China ban on initial coin offerings a blow to bitcoin
China bans kind of fundraising using digital currencies and promoted by celebrities like Floyd Mayweather.
Chinese authorities banned a type of fundraising using cryptocurrencies like bitcoin, dealing a blow to start-ups and other businesses that seized on the relatively new method of raising capital.
China’s central bank, cyberspace administration and banking, securities and other regulators have declared what are known as initial coin offerings illegal and ordered fundraising activities to “cease immediately.”
The ban wasn’t a surprise for the industry, coming after a financial technology industry association last month called for more stringent regulation of initial coin offerings, or ICOs. In recent days, authorities ordered inspections of ICO platforms, according to a document reviewed by The Wall Street Journal, and a handful of those platforms said they would stop providing services for the offerings.
Even so, prices for bitcoin and ethereum, two digital currencies that Chinese investors have pumped into ICOs, tumbled late yesterday after the ban, falling as much as 5 per cent and 11 per cent, respectively.

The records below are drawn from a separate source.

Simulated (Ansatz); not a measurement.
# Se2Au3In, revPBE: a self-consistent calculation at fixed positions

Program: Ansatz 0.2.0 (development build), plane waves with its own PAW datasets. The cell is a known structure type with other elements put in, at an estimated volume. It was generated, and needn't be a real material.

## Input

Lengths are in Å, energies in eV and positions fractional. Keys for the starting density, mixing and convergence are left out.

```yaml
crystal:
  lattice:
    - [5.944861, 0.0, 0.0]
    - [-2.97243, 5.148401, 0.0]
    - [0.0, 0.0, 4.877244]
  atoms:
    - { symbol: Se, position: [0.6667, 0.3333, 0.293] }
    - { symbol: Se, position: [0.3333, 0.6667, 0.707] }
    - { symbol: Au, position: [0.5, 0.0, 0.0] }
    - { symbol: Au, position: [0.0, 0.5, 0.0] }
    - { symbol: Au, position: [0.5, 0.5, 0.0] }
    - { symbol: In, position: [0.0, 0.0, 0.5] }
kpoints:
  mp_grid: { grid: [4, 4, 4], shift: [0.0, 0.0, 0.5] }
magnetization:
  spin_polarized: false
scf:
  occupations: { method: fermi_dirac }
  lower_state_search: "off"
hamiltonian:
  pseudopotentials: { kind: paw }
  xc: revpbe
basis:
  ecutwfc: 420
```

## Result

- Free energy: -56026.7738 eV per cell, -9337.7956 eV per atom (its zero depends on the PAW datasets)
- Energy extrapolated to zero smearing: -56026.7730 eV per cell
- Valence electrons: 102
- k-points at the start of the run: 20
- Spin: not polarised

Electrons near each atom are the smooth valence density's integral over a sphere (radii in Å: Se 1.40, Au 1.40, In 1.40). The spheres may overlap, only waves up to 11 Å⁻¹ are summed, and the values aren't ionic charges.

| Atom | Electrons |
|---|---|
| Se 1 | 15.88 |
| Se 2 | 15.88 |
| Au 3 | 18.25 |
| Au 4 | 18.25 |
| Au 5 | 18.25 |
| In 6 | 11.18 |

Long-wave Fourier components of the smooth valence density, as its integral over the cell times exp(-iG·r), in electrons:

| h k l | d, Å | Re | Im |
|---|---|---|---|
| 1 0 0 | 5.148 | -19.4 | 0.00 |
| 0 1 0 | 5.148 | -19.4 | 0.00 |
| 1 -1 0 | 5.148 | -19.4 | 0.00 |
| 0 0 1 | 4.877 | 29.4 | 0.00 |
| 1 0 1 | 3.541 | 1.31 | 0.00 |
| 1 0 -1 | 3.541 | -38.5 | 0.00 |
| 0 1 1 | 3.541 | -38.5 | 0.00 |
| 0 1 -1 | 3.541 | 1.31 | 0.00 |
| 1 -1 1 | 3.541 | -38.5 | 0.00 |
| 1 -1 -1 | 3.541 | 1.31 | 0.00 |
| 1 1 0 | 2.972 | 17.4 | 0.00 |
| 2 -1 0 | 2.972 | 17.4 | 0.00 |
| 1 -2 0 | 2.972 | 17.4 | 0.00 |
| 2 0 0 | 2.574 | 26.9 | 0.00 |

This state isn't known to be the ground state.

The government move should “help cool down the market and sweep away bad actors,” said Jehan Chu, whose crytocurrency hedge fund Kenetic Capital has invested in Chinese ICOs. He said he hoped regulators would allow some forms of digital currency financing later. “I don’t think they’re trying to kill it.”
Chinese regulators have waged a multi-front campaign against financial risks this year, after a rapid run-up in corporate debt and a proliferation of new, risky investment products, often sold to individual investors via the internet.
Scrutiny from Beijing is rising as Chinese leaders count down to a Communist Party congress next month that will reshuffle senior portfolios.
Virtual currencies have been among Beijing’s targets, being seen as a potent tool for scammers and a potential way for Chinese to move money offshore and circumvent the government’s capital controls. Chinese bitcoin exchanges, under prodding by the central bank, have adopted practices to prevent money laundering and other fraudulent activity.
The value of bitcoin and other digital currencies has soared this year to record highs, and initial coin offerings have taken off. Akin to crowd-funding, an ICO involves a firm, usually a business associated with the digital-currency sector, issuing tokens that investors can buy with digital currency and can one day exchange for a product or service.
Celebrity endorsements of coin offerings including by boxing champion Floyd Mayweather have helped promote such fundraisings in the US, which doesn’t have set rules on ICOs.
While no official fundraising figures are available, New York-based research firm Smith & Crown estimated that coin offerings this year have raised more than $US1 billion as of early July.
In China, businesses raised 2.6 billion yuan ($US397 million) in the first half of the year, according to a survey by the National Committee of Experts on the Internet Financial Security Technology, an industry group. It said that 90 per cent of the fundraising was done through bitcoin and ethereum, and that more than 100,000 individual participants were investing in the ICOs.
The piling in of retail investors has prompted entrepreneurs in the virtual-currency sector to sound the alarm about a bubble. The National Internet Finance Association, a domestic industry group backed by the central bank, warned last month about the potential for fraud, illegal fundraising and misleading advertisements.
China’s ban damps the climate for innovation in what had been a fast-evolving corner of China’s virtual-currency space, said investors, analysts and executives. Authorities in charge of overseeing risk in the country’s internet finance industry have marked 60 domestic ICO platforms for inspection.
Two major Chinese platforms specialising in ICOs have already discontinued fundraising services, while a September summit in Beijing that sought to attract entrepreneurs from around the world to discuss technologies related to virtual currencies, has now been cancelled by organisers.